Everyone Knows I Am a Haunting — Shivanee Ramlochan (Peepal Tree Press)

Today's book of poetry:
Everyone Knows I Am a Haunting.  Shivanee Ramlochan.  Peepal Tree Press.  Leeds, U.K.  2017.


"You tell him
I am the queen
the comeuppance
the hard heretic that nature intended."
                                                                                      from - Vivek Chooses Her Husband

Today's book of poetry is unsure of what to say about the flame content of these poems.  The poems in Everyone Knows I Am a Haunting come in heavy and hot.  Shivanee Ramlochan is singing in a new key, these poems, a new language - but familiar.  Ramlochan is "the hard heretic" and she's paid full price for the experience.

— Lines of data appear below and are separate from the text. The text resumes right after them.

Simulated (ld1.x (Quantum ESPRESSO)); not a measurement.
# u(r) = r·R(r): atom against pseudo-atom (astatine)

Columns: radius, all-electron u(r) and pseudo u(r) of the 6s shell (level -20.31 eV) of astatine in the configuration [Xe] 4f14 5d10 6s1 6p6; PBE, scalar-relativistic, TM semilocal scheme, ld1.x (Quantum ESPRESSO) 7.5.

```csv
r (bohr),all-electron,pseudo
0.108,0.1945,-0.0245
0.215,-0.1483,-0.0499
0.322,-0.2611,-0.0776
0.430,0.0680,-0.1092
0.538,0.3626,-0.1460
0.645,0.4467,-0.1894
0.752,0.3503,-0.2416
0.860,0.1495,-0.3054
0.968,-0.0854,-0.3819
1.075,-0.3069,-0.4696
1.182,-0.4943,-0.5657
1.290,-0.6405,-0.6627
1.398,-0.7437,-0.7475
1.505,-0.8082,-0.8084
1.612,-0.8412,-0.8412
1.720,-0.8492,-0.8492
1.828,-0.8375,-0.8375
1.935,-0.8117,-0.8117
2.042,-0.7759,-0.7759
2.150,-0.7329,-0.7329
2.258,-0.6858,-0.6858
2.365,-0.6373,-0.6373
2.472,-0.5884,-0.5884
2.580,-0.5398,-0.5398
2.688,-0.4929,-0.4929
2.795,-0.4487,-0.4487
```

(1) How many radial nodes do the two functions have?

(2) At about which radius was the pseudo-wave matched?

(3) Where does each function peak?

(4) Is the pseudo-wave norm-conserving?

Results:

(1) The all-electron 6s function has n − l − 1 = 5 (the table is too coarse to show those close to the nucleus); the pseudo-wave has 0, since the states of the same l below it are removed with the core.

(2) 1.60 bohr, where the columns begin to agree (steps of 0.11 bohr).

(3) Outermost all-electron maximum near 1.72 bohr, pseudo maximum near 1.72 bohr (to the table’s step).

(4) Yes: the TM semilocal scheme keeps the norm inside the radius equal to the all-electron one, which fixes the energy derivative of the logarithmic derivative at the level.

Shivanee Ramlochan's poetry almost does feel haunted.  Today's book of poetry thinks we understand the need for ghosts to do her bidding.  Like more women then we will ever know about, the heroine of these poems has been raped.  That Ramlochan can/does make poetry, art and beauty out of such horror renders these poems almost sacred.

Duenne Lara

If 
I write into you hard enough
the rumour murmurs that you'll come for me.

If
I scratch you through the water mirror, suck you under my talons,
will you knock & claim me? I keep
this one soft garden in my trachea vacant; I
stripped speech for split gourds, choking on seeds so you
might come and live in me, little
lover, come
claim these metatarsal prayers.

Everyone knows I am haunting.

Enact it again, you whisper, using mora and purpleheart to tell me.
Mourn me all over, cloister to caul.
Weep me upright in our wedding bower, my little bride, and I
do, I do,

I take the four rivers of the forest by throat and algal sinew,
pump the waters into my lungs. Come,
I'll christen you away from the devil's doorstep,
duenne suitor, duenne saviour, duenne dowry,
Duenne, you are mine

by sharp incense and pistol recoil, by moth fabric and mouth to mouth.
The wooden atlas delivers deeper rings in us
while the devil tries again to win your heart,
grinning.

Come here, she marrow-bites.
I have something for you, but it looks like torture.
She scrapes it from the ruins of the moonlight museum.
She smiles as it eats our national anthem from your tongue.

No one told you how it would hurt, to have your feet forced against
family hearth.
The mangroves stroked you taut while the devil cracked your bones right,
a blister body of devotion
a casket of cunning charms to stamp you for her service.

I will never make you walk again, if you will be mine.

...

Shivanee Ramlochan's women, clan after clan, embody strong and resilient characters of noble charm and wit.  You also know that they are willing to carry a sharp knife that no gentleman need ever see.  Ramlochan's women love other women.  And are willing to cut bad men.

Today's book of poetry admits that we had to go to the mattresses with Everyone Knows I Am a Haunting.  Generally we don't like to admit how many times we have to go to the dictionary to get through a poem (and usually that is a poem killer), but with Lady Shivanee we were willing to do whatever it took.  Once you are on certain rides you don't ever want them to stop.  Dame Shivanee Ramlochan is a beautiful monster poet.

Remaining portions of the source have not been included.